The Riddle of Japan

A new film by documentarian Trinh Minh-ha is timeless and apolitical -- much to our disappointment

The Fourth Dimension, Trinh T. Minh-ha's new video essay built out of footage shot in Japan, resembles -- despite a good deal of chin-pulling philosophizing about time, space, and "the ever-increased speed of programmed agency" -- two other filmed essays largely about Japan made in the 1980s, Chris Marker's Sans Soleil (Sunless) and Wim Wenders' Tokyo-Ga. Marker and Wenders have made some great films, but their Japanese works bought into an exoticized myth of that country, throwing up images of an imaginary pure Japan from out of the past and contrasting those images with what the filmmakers argued is the high-tech, unnatural Japan of today. Trinh's film follows pretty much the same strategy. Handheld footage of Buddhist temples and traditional dancers is intercut with images of bullet trains, while the director murmurs imprecations against the few square yards of space train riders have, and how, like nature in Japan, "human nature itself is carefully choreographed and shaped."

Many of Trinh's comments are thought-provoking in their play with proverbs and paradoxes, but unlike her image of Japan -- which she calls "the home of the module unit, the first of the prefab lands" -- her film seems unshaped. Toward the end she launches into a digression about a young woman killed in the 1960 student demonstrations against a treaty with the U.S., but she never follows up on the thought. A little later she mentions Japan's poor treatment of its minority populations, but that point, too, gets dropped. The sudden references to politics seem like mandatory gestures, where they might have been at the core of a more penetrating look at Japan.

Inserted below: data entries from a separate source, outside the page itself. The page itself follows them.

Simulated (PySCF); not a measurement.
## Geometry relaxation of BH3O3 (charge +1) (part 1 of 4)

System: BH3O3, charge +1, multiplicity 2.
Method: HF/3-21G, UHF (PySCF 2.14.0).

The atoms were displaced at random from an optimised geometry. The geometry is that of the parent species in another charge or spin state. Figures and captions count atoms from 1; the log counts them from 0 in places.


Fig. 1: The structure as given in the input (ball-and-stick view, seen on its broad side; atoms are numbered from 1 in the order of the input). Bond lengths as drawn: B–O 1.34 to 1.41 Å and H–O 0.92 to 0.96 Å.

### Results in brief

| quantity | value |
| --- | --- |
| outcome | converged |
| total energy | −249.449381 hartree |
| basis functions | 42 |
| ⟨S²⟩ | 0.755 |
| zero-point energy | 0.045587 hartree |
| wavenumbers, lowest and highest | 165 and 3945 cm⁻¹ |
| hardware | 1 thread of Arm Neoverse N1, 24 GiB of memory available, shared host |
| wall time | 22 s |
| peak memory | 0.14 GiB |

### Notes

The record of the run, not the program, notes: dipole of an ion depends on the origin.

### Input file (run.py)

Instead Trinh devotes the great bulk of her film to the aforementioned touristy exoticism, while her soundtrack whispers comments such as "Nothing is natural, for the natural at its most natural is carefully hidden" and "Encounters inside Japan only make you aware of an outside Japan." Trinh, a UC Berkeley professor who has made some very good documentaries questioning Western images of Africa and Vietnam, has unaccountably adopted an essentialized, timeless, apolitical vision of Japan. In different ways, so have many Western fans of Japanese culture, who find in, say, Yasujiro Ozu's films the "real Japan" missing in "Westernized" filmmakers like Kurosawa. (Wenders' film was more or less in this vein.) But how is Kurosawa -- or, for that matter, the makers of violent action films or anime -- any less Japanese than Ozu? When Trinh speaks of "relentless pressures to conform" leading to Japan's "relentless drive for form" over shots of dancers in a parade, she may be generalizing as much about the Japanese as any ethnographer ever did with a Voice of God narration over shots of dancing African tribesmen.

As a film, The Fourth Dimension could be described the way Trinh defines ice: "time frozen in its movement." Although what she films is often attractive, Trinh reveals no special flair for composing images; still, the film includes at least one great shot, of a row of priests parading single file with their umbrellas through the rain. The film centers around Trinh's thoughts on "the fourth dimension" -- time. To Trinh, the Japanese are experts on "the art of framing time," and the corridors and passageways of traditional Japanese buildings form a wondrous visual metaphor for our human progression as we age. "Sliding open the screens, I find myself stepping suddenly into the fourth dimension," she tells us. "The journey unfolds, through the unseen but dominant framing of time." These speculations are quite intriguing, and the juxtaposition of Trinh's gnomic narration and her largely banal images of Japan would doubtless repay multiple viewings by sympathetic philosophers. But as a document on Japan The Fourth Dimension leaves much to be desired. Like travelers on bullet trains, viewers of this film become encapsulated in her notions, moving in an unchanging space across the changing landscape. "To perform a ritual one must slow down," we are told. But must the Japanese always be found performing rituals?